Oh No! It's Still Alive !!!!

Richard A Whitenight rum.runner at JUNO.COM
Wed Aug 8 17:18:28 MDT 2001




AUG 08, 2001
Data Permanently Erased From Florida Computers
By DAVID BARSTOW
n independent examination of four computers used by Katherine Harris, the
Florida secretary of state, and her aides during last fall's presidential
recount has found evidence that the machines were used more extensively
than either Ms. Harris or her spokesman had acknowledged.
The examination, paid for by a group of news organizations including The
New York Times, also found that some information had probably been
permanently erased earlier this year after new operating systems were
installed on three of the four computers, experts from Ontrack Data
International Inc., a firm based in Minneapolis, said yesterday.
While finding "bits and pieces" of hundreds of partly deleted files, they
said there was no way to know the full extent of the destruction. But
they also said they had found no evidence that records had been
systematically purged as part of an intentional effort to destroy
election documents.
"If somebody did that, then it was a pretty poor attempt to cover their
tracks," said Mike Rands, manager of operations for DataTrail, a division
of Ontrack Data that specializes in data recovery and forensic computer
examinations.
Indeed, the company's examination unearthed dozens of election- related
documents that had never been released by Ms. Harris's office. Among
other things, the examination showed that Ms. Harris's lawyers and aides
used the machines to send and retrieve e-mail messages, conduct legal
research via the Internet, prepare Ms. Harris for potential questions
from reporters and even to hunt for snappy quotations for her speeches.
For months, Ms. Harris's lawyers have insisted that the computers had
been used solely to write news releases.
Yesterday's findings contradicted several other statements issued by Ms.

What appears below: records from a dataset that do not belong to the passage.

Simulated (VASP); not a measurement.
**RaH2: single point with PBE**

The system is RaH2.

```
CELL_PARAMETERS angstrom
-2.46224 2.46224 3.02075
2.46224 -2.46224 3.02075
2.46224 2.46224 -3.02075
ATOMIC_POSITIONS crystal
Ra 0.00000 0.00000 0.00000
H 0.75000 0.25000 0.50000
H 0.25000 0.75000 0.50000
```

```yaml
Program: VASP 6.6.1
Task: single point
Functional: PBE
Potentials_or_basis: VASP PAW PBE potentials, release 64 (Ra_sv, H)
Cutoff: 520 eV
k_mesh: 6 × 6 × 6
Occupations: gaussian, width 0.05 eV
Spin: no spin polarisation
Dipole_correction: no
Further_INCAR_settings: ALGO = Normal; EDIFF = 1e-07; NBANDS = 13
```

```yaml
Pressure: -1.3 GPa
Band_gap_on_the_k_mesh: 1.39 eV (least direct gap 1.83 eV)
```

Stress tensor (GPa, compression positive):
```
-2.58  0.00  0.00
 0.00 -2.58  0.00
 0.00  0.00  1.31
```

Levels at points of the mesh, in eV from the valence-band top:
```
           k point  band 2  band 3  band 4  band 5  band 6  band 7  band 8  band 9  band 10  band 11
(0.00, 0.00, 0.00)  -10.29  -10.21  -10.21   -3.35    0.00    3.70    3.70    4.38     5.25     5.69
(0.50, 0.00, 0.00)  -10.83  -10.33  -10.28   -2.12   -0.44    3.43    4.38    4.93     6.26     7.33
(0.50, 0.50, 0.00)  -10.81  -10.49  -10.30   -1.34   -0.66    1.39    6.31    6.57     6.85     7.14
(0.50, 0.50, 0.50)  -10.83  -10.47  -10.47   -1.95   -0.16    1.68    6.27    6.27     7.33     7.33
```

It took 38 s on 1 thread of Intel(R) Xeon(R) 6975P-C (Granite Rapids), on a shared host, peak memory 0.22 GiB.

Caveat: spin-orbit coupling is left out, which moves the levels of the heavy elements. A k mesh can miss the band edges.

Harris's office about the computers, which were installed in a conference
room just off her Tallahassee office. Her aides christened the conference
room the "war room," and it served as the primary gathering spot where
Ms. Harris and her senior advisers spent several tense weeks formulating
decisions that helped shape the outcome of one of the closest
presidential elections.
In response to requests by The Times to inspect the computers in March,
Ms. Harris's aides initially said that any records related to the
election had been "erased" when the machines were "reformatted" early
this year. Weeks later, they produced about a dozen election documents
from the computers, saying those were all that could be found after an
extensive search by their own computer technicians. Ms. Harris's lawyers
then denied subsequent requests to inspect the hard drives.
Ms. Harris reversed this position last month after The Times published
the results of a six-month investigation into how the state handled
overseas absentee ballots.
In its investigation, The Times found that two veteran Republican
political consultants used the war room computers to write many of Ms.
Harris's pronouncements during last fall's recounts. One of those
statements appeared to liberalize the rules for counting overseas
absentee ballots, a change that many Democrats viewed as a partisan gift
to George W. Bush, who beat Vice President Al Gore by two to one among
Florida's overseas voters.
The Times's investigation found that local canvassing boards counted 680
overseas ballots that failed to comply with state election laws,
overwhelmingly in counties carried by Mr. Bush.
Ms. Harris, who served as a state co-chairwoman of Mr. Bush's campaign,
has denied any effort to undermine Florida's rules on absentee ballots,
saying all of her actions were "fair, consistent and evenhanded."
The records recovered from the war room hard drives by Ontrack Data shed
no new light on the drafting of Ms. Harris's statement about overseas
absentee ballots, but they do reflect the care with which her aides
drafted and redrafted her public statements. And they show that far more
records about the election remained in the hard drives than had been
released by Ms. Harris's office.
Ms. Harris retained a computer expert, William Morgan, to examine the war
room computers. That examination was conducted before Ontrack examined
the hard drives, but Mr. Morgan's findings have not yet been released.
In a statement released last night, Ms. Harris said that the Ontrack
findings proved that no records were destroyed and that "no partisan
political activity transpired in my office during the recount."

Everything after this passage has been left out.